While in Utah we stayed with some good friends (Rick and Kim) from our own college days, and one evening the talk turned to meals.  I mentioned that I had already made plans for our upcoming Sunday dinner, 2,000 miles and two days away.  Kim nodded, having made similar preparations many times in the past when her family was in circumstances similar to ours.  I commented that our Sunday meal probably hadn't even crossed Dallas's mind.  He agreed, and further explained that he figured when he got hungry, he was perfectly capable of opening up the cupboard and finding something for himself to eat.  Rick was simpatico with Dallas's sentiments.

Not a big thing really, but I've thought about it a bit, trying to understand and appreciate the differences in our perceptions and plans.  I know part of it has to do with routines and division of labor.  For example, in our home, I plan and prepare the vast majority of our meals.  But I think some part of it also has to do both with how we perceive our roles and how we perceive the abilities and responsibilities of others.  And I wonder if there isn't a small part left over that can even be traced to our natures.


The women I know are generally more focused on taking care of others than the men I know. 

It seems sometimes that men, often having confidence and autonomy themselves, figure that others are just as confident and autonomous.  I wonder if they figure that other people can take care of themselves, or ask for help if they can't.  On the other hand, it seems that women often step in and serve and succor, since to many of them these acts are ways of expressing their concern, caring and love.

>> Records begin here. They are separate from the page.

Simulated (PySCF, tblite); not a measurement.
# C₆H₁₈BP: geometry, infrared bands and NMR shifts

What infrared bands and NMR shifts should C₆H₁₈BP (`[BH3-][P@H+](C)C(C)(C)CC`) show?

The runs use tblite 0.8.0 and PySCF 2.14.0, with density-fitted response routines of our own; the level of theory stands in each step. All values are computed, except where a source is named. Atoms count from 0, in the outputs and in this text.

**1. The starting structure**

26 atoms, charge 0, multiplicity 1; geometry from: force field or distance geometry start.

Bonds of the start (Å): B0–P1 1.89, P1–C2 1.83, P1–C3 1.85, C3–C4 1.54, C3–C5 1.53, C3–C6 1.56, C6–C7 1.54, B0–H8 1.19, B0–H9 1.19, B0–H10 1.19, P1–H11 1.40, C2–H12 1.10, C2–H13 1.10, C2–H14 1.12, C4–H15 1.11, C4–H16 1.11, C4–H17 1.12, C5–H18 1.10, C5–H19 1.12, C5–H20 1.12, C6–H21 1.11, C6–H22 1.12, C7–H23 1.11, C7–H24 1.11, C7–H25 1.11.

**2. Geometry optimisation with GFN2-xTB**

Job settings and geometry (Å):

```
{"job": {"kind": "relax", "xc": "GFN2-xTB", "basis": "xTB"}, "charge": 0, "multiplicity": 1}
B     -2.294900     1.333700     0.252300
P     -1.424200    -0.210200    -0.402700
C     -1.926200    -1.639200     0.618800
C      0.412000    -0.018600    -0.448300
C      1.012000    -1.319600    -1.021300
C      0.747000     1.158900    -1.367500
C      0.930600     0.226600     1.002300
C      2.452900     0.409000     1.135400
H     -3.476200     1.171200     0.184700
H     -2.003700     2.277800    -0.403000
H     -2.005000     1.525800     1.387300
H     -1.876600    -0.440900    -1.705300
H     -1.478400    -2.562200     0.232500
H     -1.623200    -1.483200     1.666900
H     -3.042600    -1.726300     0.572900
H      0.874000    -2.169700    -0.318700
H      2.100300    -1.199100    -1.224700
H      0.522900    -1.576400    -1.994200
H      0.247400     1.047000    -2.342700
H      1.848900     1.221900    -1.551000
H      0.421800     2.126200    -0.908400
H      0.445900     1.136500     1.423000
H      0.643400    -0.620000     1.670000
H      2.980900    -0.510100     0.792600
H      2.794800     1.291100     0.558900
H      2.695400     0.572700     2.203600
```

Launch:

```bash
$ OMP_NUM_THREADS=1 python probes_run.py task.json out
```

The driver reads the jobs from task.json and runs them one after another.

I'll bet that sometimes, we--meaning men and women--both miss the mark.  Women who are serving out of love might send the unintended message that the recipient is incapable of accomplishing a given task for themselves.  Men who assume that someone who doesn't ask for help doesn't need any might seem uncaring to a person unable to bring themselves--for reasons including shyness, embarrassment, shame, etc.--to ask for assistance they might need.

We can probably learn from each other in this--as in most things.